Disadvantages of OOP:
• Can be complex, use more memory, and slower for small programs.
1. Data Parallel Programming
Definition:
• A type of parallel programming where the same operation is performed
simultaneously on multiple data elements.
Key Points:
• Focuses on data, not tasks.
• Each processor works on a portion of the data.
• Common in scientific computing, image processing, and simulations.
Example:
• Adding two arrays element by element in parallel.
2. Functional Programming
Definition:
• A programming style where programs are constructed using pure functions and
immutable data.
• Functions do not change state or have side effects.
Key Points:
• Emphasizes declarative style (what to do, not how).
• Functions can be passed as arguments, returned from other functions.

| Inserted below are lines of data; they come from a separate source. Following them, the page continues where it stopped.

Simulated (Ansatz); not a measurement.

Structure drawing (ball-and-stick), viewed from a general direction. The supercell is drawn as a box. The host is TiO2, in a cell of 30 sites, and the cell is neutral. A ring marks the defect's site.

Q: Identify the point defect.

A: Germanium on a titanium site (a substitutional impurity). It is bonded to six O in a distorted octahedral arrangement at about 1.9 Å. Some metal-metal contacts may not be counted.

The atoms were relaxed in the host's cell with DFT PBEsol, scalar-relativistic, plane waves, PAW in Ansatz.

• Examples: Haskell, Scala, parts of Python, JavaScript.
3. Data Flow Programming
Definition: A programming paradigm where the program is represented as a graph of data
flowing between operations.
• Execution depends on availability of input data, not the order of instructions.
Key Points:
• Good for parallelism and reactive systems.
• Each node performs an operation and sends output to other nodes.
• Examples: LabVIEW, Apache NiFi.
Example:
• A graph where sensor data flows → filtered → analyzed → stored.
In short:
• Data Parallel: Same operation on many data items simultaneously.
• Functional: Uses pure functions, avoids changing data.
• Data Flow: Computation happens as data moves through a network of operations.
1. Scheduling in Parallel Programs
Definition:
Scheduling in parallel programming is the process of deciding the order in which tasks (or
threads) are executed on processors to improve efficiency and reduce execution time.
Goals:
• Minimize total execution time.
• Maximize processor utilization.
• Balance workload among processors.
Types of Scheduling:
1. Static Scheduling:
o Task assignments are made before execution.
o Works well when task sizes and execution times are predictable.
o Pros: Simple, less overhead.
o Cons: Not flexible if task times vary.
2. Dynamic Scheduling:
o Tasks are assigned during execution as processors become free.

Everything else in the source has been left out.